How websites can block code from unknown sources.
June 29, 2009

Sites that rely on user-created content can unwittingly be employed to attack their own users via JavaScript and other common forms of Web code. This security issue, known as cross-site scripting (XSS), can, for example, allow an attacker to access a victim’s account and steal personal data.

Patsy attack: An attacker (shown in red) can use cross-site scripting to force a user’s computer (left) to attack another system (middle), just by visiting a seemingly innocent website (top).

Now the makers of the Firefox Web browser plan to adopt a strategy to help block the attacks. The technology, called Content Security Policy (CSP), will let a website’s owner specify what Internet domains are allowed to host the scripts that run on its pages.

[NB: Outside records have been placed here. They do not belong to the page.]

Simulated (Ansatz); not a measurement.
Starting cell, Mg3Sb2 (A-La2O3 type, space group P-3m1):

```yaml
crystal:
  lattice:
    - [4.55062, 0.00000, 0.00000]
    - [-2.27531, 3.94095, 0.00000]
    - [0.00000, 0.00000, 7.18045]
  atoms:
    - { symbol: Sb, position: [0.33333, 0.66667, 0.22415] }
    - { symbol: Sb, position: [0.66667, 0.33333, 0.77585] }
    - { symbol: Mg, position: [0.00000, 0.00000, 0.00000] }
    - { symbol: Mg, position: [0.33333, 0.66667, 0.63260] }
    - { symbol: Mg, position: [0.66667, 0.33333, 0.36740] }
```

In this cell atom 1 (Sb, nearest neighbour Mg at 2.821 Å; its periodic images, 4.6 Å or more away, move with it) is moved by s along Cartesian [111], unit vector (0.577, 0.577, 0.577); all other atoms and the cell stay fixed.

“In this case, they are not creating a new technology alternative to HTML, nor protecting the user against an existing problem,” says Eduardo Vela, an independent security researcher who will talk about XSS attacks at next month’s Black Hat security conference, in Las Vegas. “They are actually removing the features in HTML that allowed these problems in the first place.”

XSS attacks have caused numerous headaches, particularly for social networks and Web 2.0 companies, allowing attackers to hijack eBay auctions, for example, and create a worm that caused MySpace users to automatically befriend a user named “Samy.” The core problem is that many sites allow untrusted users to add their own content to pages while Web browsers treat all content returned by a website as coming from the same entity. If the website is trusted, the content created by an unknown user is trusted as well. The issue has been counted as one of the 25 most serious coding problems by the SANS Institute, a training organization for system administrators and programmers.

In many cases, Web companies can hunt down and restrict dangerous user-created content. But because many sites are so big, finding and fixing all vulnerabilities is a time-consuming and difficult task. Moreover, many sites, notably social-networking ones, want to allow their users some leeway to create interesting content.

Mozilla’s CSP will break with Web browsers’ tradition of treating all scripts the same way. Instead, it will require that participating websites put their scripts in separate files and explicitly state which domains are allowed to run the scripts.

The Mozilla Foundation, which makes the Firefox browser, selected the implementation because it allows sites to choose whether to adopt the restrictions. “The severity of the XSS problem in the wild and the cost of implementing CSP as a mitigation are open to interpretation by individual sites,” Brandon Sterne, security program manager for Mozilla, wrote on Mozilla Security Blog. “If the cost versus benefit doesn’t make sense for some site, they’re free to keep doing business as usual.”

The new security measure is based on suggestions made by Web-security specialist Robert Hansen back in 2005. The researcher had been studying different types of Web attacks and had identified an interesting idea: allowing websites to change the security level of the user’s browser.

Hansen turned the idea on its head and, instead, came up with a model that he called Content Restrictions. “The model shouldn’t be, if you trust me, disable all the security; the model should be, trust me to tell you not to trust me,” says Hansen, who is now CEO of Web security consultancy SecTheory. “If I know a page is bad, then I should be able to tell you that the page is bad.”

An engineer at the Mozilla Foundation, Gervase Markham, championed the idea within the Firefox team and further developed the technology, and noted Web security researcher Jeremiah Grossman publicly called for adoption of the technique. Four years later, Mozilla has committed to implementing the technology.

The new Firefox security feature could help block another form of attack, known as clickjacking, which allows an attacker to trick a user into clicking an unsafe button–for example, initiating a bank transfer when she believes that she is sending an e-mail. However, clickjacking is a problem so pervasive that an opt-in model really doesn’t work, says Hansen.

Not everyone agrees that such Content Restrictions is the way to go. Microsoft has created a cross-site scripting filter in Internet Explorer 8 that blocks probable attacks from reaching the victim’s browser. The company has also introduced a new feature, called X-FRAME-OPTIONS, in Internet Explorer 8, which can be enlisted by sites to restrict the use of scripts in iframes–a trick employed by attackers to run code invisibly.

Such efforts, and the difficulty of incorporating CSP into the software giant’s Web architecture, .NET, makes it likely that Mozilla’s CSP won’t be adopted by other browser makers, argues Vela, who plans to present his own solution at Black Hat. “I sincerely don’t think it’s going to be largely adopted,” he says, “mostly because it’s so complicated.”

Mozilla, which declined to comment beyond the blog posting, will likely have the technology ready to incorporate into Firefox in 6 to 12 months, says Hansen. “The next step is to get eBay and MySpace to pick it up and say, ‘Hey, this is great,’” the researcher says.